Star Treatment

I made these photos of Camille because she is effervescent, a constant in my life, arcing bright white streaks through my mind like a comet. Camille in white, Camille draped over a chair, Camille wearing a headdress of pearls, Camille in the stars. I spent more than a few hours cutting these stars out of silver paper using a stencil which I also made. I then secured them using tape and some fishing line to my ceiling and this lovely piece of dark purple fabric which I found at a store for repurposed craft supplies.

Cassiopeia was a favorite constellation growing up, being one of the few with what my twelve-year-old mind understood was sex appeal. Cassiopeia was a queen in Aethiopia, and mother to the Aethiopian princess Andromeda. She was beautiful but also very vain. She claimed that she and Andromeda were more beautiful than the Nereids (ocean nymphs, and daughters of Poseidon). Poseidon grew angry at this and sent a huge wave to flood the country. Cassiopeia then decided (along with her husband, let’s not forget) to sacrifice Andromeda to the sea by chaining her to a rock. Andromeda did not end up becoming a sacrifice, due to Perseus’ rescue. Poseidon still thought Cassiopeia deserved punishment after being foiled, tied her to a chair, and flung her up among the stars. For half the year, the constellation (which looks like an “M” or a “W”) hangs upside down in the sky as part of her punishment.

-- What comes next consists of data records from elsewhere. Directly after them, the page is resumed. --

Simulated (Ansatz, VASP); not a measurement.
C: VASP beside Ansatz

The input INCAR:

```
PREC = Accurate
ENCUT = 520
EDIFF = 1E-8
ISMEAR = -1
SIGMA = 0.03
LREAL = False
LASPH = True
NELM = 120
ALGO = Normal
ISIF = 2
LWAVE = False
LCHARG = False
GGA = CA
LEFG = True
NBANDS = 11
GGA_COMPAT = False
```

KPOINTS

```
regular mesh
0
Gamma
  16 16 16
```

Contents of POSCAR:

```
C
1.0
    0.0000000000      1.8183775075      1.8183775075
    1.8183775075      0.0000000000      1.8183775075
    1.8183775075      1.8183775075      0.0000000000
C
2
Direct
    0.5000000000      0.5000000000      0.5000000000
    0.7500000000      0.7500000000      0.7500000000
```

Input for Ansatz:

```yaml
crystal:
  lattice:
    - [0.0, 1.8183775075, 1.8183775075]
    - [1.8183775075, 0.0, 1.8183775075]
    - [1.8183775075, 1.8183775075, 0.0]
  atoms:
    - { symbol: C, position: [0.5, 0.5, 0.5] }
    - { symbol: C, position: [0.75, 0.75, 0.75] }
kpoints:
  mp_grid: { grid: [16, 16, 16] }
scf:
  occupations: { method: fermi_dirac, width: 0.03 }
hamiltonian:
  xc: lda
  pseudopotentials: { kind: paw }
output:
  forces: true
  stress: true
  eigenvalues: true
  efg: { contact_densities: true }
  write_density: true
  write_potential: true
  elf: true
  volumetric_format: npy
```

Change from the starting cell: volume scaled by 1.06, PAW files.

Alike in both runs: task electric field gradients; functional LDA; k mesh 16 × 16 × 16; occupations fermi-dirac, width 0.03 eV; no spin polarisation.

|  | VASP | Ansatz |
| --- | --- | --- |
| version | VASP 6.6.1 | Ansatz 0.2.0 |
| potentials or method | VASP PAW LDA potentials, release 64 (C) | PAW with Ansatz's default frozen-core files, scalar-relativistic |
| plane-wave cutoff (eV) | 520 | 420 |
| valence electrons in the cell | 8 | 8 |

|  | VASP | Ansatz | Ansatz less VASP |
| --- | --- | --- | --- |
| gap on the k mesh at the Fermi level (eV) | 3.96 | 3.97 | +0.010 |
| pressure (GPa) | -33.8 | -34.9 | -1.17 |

Lately, I’ve been thinking about this series and what it means to me. My partner suggested that I read “Why I Write” by George Orwell. It was a decent essay, though I liked the response by Joan Didion better. Orwell listed four main reasons people write: sheer egoism, aesthetic enthusiasm, historical impulse, and political purpose. As soon as I read the paragraph about aesthetic enthusiasm, my pulse lept. Orwell described this as

“Perception of beauty in the external world, or, on the other hand, in words and their right arrangement. Pleasure in the impact of one sound on another, in the firmness of good prose or the rhythm of a good story. Desire to share an experience which one feels is valuable and ought not to be missed. The aesthetic motive is very feeble in many writers, but even a pamphleteer or writer of textbooks will have pet words and phrases that appeal to him for non-utilitarian reasons; or he may feel strongly about typography, width of margins, etc. Above the level of a railway guide, no book is quite free from aesthetic considerations.”

I’d be foolish to say there is no egoism in my work. I am human and often preoccupied with myself. I make these for pleasure. I feel good making them. I also have a “desire to share an experience which one feels is valuable and ought not to be missed.” The work I like best (mine and others) is work I can tell people put time into. I don’t want to see the first draft upon the page and call it finished.